Metropolitan News-Enterprise


Thursday, February 28, 2002


Page 3


Ninth Circuit Denies En Banc Review of Ruling That Phelps Coerced Verdict


By a MetNews Staff Writer


The Ninth U.S. Circuit Court of Appeals yesterday denied prosecutors’ request for an en banc hearing on whether a Los Angeles Superior Court judge coerced a juror into voting to convict in a 1992 murder trial.

In a brief order, the court said that none of its 24 active judges had called for an en banc review following a Jan. 15 ruling by a three-judge panel that ordered a new trial for William Packer.

Judge Harry Pregerson, writing for himself and Judge Stephen Reinhardt, said Superior Court Judge Beauford Phelps gave one-sided instructions in response to a juror’s complaint that she was getting a “beating” from fellow jurors over her unwillingness to join the majority.

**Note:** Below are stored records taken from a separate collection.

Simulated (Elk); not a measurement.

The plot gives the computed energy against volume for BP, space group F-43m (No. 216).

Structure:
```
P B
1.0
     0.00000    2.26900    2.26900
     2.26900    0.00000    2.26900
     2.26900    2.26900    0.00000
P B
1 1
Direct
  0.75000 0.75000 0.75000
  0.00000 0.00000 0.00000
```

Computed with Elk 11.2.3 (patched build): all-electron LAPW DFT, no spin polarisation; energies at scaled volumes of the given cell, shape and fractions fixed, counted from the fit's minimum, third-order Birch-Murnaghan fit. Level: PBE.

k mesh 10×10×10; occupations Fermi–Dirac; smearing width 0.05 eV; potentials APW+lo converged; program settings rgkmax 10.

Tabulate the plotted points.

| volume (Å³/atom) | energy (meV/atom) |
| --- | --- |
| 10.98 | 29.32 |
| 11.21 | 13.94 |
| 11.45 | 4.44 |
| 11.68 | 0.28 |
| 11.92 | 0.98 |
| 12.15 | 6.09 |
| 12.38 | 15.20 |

Judge Barry Silverman dissented, saying Packer’s lawyer chose to gamble on the verdict rather than move for a mistrial. He also argued that the instructions couldn’t have had a coercive effect since the jurors continued to deliberate for several hours after they were given.

Silverman, according to yesterday’s order, voted to grant a rehearing before the panel, but neither he nor any other judge of the court called for review by an enlarged court of 11 judges.

Packer is married to attorney Monica Knox, who has represented him since 1993. Knox worked on the brief for his successful appeal, which was argued by Los Angeles lawyer Elizabeth Newman.

The relationship between Packer and Knox resulted in her being banned from sending attorney mail, or making attorney visits, to inmates in the state prison system, although an exception was made for one specific client, a death row inmate.

Deputy Attorney General Kenneth Sokoler represented the state.

Packer was tried before Phelps—who has since retired—on 17 felony counts, including second degree murder and attempted murder. Those two charges were still to be resolved after jurors returned verdicts finding him guilty of two counts of attempted robbery, two counts of assault with a deadly weapon, and one count of assault with a firearm, while acquitting on 10 other charges.

One juror, Eva Radcliff, wrote the judge during deliberations, saying she had “health problems” but agreed to continue after meeting with Phelps and counsel. On the next day of deliberations, however, the jury foreman wrote to complain that Radcliff “does not appear to be able to understand the rules” concerning deliberation.

After Phelps read the note aloud in open court, in the presence of the jury, the foreman explained that the panel was “just having the same conversation over the same issue over and over again.” The judge cautioned the jury that each juror had a right to disagree with the others, but that no juror had “a right not to deliberate.”

Radcliff later wrote the judge, complaining that she had been exposed to a “public beating in the jury box” and to further “beatings” from her fellow jurors and wanted off the panel.

The judge than had another meeting with Radcliff, over objections from defense counsel that the juror was being pressured into changing or vote or leaving the panel.

Radcliff told the judge her fellow jurors were upset that she wasn’t going along. Deliberations then continued, after the foreman assured Phelps that jurors were deliberating and that a verdict might be reached, before jurors were sent for the day.

Jurors found Packer guilty of attempted murder the next day and of murder the day after that.

But Pregerson said the trial judge should have realized that Radcliff felt intimidated as a result of having other jurors’ discomfort with her discussed in open court. The problem was exacerbated, the appellate jurist said, because Phelps told the jurors that they were required to deliberate, but “never reminded Radcliff or the other jurors of their obligation not to surrender their conscientiously held beliefs.”

Silverman argued in dissent that Packer shouldn’t be allowed to complain about Radcliff staying on the jury after defense counsel argued against her being excused.

The case is Packer v. Hill, 00-57051.